Thanks for the quick response Andrew, I bumped the python to 3.12.0, bumped library, checked cpu and gpu history, which, it maximizes the entire gpu history during runtime

Yet it still takes 5 more minutes to process the same FLAC file provided, even in same model model_bs_roformer_ep_317_sdr_12.9755.ckpt maybe 2022 M2 is significantly weaker than M3 Max?

beveradb commented 2 months ago

That is still kinda surprising! Can you try the other models I tried to compare runtimes for the other architectures? If they're all slower by a similar amount I'd be inclined to agree with you (but still surprised)

caner-cetin commented 2 months ago

Tried by the way, forgot to add that. They are significantly slower than your benchmarks. At least 1 minute slower on fastest, like, 10 minute slower for an entire album. I am surprised too. At least the awesome quality overall compensates the speed lol.

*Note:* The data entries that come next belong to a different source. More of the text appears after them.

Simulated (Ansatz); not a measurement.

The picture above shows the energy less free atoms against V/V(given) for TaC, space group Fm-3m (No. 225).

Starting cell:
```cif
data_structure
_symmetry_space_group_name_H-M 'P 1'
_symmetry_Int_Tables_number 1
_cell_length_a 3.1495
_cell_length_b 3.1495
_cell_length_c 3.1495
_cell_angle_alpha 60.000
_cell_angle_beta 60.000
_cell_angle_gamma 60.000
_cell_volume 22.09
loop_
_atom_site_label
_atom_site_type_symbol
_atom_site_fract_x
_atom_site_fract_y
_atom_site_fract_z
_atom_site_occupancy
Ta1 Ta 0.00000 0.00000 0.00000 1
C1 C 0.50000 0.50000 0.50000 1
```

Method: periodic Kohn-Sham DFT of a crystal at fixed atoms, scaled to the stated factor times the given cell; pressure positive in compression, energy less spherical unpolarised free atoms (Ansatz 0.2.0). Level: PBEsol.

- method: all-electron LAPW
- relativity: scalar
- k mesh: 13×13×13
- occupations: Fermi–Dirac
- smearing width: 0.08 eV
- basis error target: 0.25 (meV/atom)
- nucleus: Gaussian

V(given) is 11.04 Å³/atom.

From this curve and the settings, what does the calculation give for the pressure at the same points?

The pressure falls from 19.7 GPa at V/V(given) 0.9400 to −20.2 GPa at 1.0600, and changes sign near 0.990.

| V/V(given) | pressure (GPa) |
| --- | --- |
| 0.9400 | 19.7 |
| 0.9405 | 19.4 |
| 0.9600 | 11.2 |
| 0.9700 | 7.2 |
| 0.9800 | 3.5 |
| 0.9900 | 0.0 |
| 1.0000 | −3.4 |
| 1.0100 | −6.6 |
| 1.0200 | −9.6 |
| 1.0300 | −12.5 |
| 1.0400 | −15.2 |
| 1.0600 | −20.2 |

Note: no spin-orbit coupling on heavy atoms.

caner-cetin commented 2 months ago

Researched for a few days, tried to disable Metal Processing Shader (which was horrible, iterations per second dipped to 18 second), tried to build Torch myself, but best I could get was 12 seconds per iteration. meanwhile ye olde shitbox 1650ti could do 5.50 seconds per iteration out of the box. i dont think there is too much to add, i will just assume Torch runs horrible on M2, aand will close it here. thanks for the reply again.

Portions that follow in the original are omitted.